Roberto Maldonado v. Eric Holder, Jr.
786 F.3d 1155
| 9th Cir. | 2015Background
- Maldonado, a former lawful permanent resident, was deported to Mexico multiple times after a 1991 burglary conviction and alleges he was repeatedly tortured by corrupt Mexican police who forced him into an enterprise that victimized deportees.
- He testified credibly to severe torture (beatings, electric shocks, cigarette burns, near asphyxiation) and that the corrupt police coerced him to guide deportees to be kidnapped; he later reentered the U.S. and was removed again.
- After DHS reinstated his 1997 removal order, an asylum officer found a reasonable fear of torture and referred him for CAT relief; before an IJ he sought only CAT deferral of removal.
- The IJ credited Maldonado’s testimony but denied CAT relief based on the conclusion that internal relocation within Mexico was possible and that the government was prosecuting police corruption.
- The BIA affirmed, relying on Ninth Circuit precedent (notably Lemus-Galvan) that placed on petitioners a burden regarding internal relocation; the Ninth Circuit granted review, overruled prior case law to the extent it imposed a separate relocation burden, and remanded to the BIA.
Issues
| Issue | Plaintiff's Argument | Defendant's Argument | Held |
|---|---|---|---|
| Proper allocation of burden on internal relocation under CAT | Maldonado: §1208.16(c)(3) requires consideration of relocation evidence but does not shift burden; petitioner bears overall burden to prove likelihood of torture | Government/BIA: prior Ninth Circuit framework required petitioner to show internal relocation impossible or inability to safely relocate | Court: Overrules prior cases to the extent they imposed a separate burden; petitioner retains overall burden to prove "more likely than not" torture and IJ must consider relocation as one non‑dispositive factor |
| Mootness of petition after removal | Maldonado: not moot — DMV record indicates he likely returned to U.S.; relief (deferral) would allow him to remain | Government: removal raises mootness concerns but did not press dismissal; argued agency should decide relocation issues first | Court: Petition not moot; proceeds because evidence suggests petitioner is present in U.S. and relief would affect him |
| Applicability of asylum burden-shifting to CAT relocation | Maldonado: CAT regs lack asylum’s explicit burden-shifting; asylum cases inapt | Government/BIA: relied on analogous asylum principles in some precedents | Court: Rejects importing asylum burden-shifting (overrules Perez-Ramirez to that extent) |
| Standard of review and remand | Maldonado: BIA relied on now-overruled precedent making relocation dispositive; needs reconsideration | Government: BIA should clarify regulations in first instance | Held: Grant petition and remand to BIA to reevaluate CAT claim consistent with proper reading of §1208.16(c)(3) and Ninth Circuit precedents |
Key Cases Cited
- Hasan v. Ashcroft, 380 F.3d 1114 (9th Cir. 2004) (prior Ninth Circuit discussion of relocation in CAT context)

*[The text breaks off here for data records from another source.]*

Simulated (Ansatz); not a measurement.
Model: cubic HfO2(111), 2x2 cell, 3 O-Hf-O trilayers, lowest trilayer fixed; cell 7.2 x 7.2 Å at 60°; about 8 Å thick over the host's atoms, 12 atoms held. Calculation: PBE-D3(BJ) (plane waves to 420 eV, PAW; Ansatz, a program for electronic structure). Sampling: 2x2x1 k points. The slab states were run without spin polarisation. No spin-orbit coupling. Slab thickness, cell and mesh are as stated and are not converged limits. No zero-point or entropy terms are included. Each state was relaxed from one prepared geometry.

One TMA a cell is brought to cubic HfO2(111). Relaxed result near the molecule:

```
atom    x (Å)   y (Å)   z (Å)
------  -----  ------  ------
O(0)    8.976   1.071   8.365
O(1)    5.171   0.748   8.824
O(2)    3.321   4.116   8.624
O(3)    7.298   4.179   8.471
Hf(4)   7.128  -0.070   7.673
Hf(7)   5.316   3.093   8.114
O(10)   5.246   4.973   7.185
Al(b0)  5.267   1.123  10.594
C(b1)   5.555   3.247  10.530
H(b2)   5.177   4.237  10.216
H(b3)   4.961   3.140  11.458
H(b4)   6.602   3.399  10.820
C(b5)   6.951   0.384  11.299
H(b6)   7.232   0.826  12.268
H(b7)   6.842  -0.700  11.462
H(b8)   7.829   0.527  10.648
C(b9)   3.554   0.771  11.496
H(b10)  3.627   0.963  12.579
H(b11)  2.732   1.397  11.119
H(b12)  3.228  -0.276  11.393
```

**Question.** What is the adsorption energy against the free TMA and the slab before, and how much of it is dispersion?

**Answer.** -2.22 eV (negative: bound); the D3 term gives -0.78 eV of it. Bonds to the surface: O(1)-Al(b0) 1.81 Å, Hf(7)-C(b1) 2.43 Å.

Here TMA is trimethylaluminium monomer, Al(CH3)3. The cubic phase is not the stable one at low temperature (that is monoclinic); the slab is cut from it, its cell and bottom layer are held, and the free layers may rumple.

- Lemus-Galvan v. Mukasey, 518 F.3d 1081 (9th Cir. 2008) (used by BIA to require showing that internal relocation was impossible)
- Singh v. Gonzales, 439 F.3d 1100 (9th Cir. 2006) (relied on Hasan regarding relocation consideration)
- Perez-Ramirez v. Holder, 648 F.3d 953 (9th Cir. 2011) (imported asylum burden-shifting into CAT; partially overruled here)
- Kamalthas v. I.N.S., 251 F.3d 1279 (9th Cir. 2001) (describes petitioner’s burden under CAT)
- Brezilien v. Holder, 569 F.3d 403 (9th Cir. 2009) (agency deference principles for BIA regulation interpretation)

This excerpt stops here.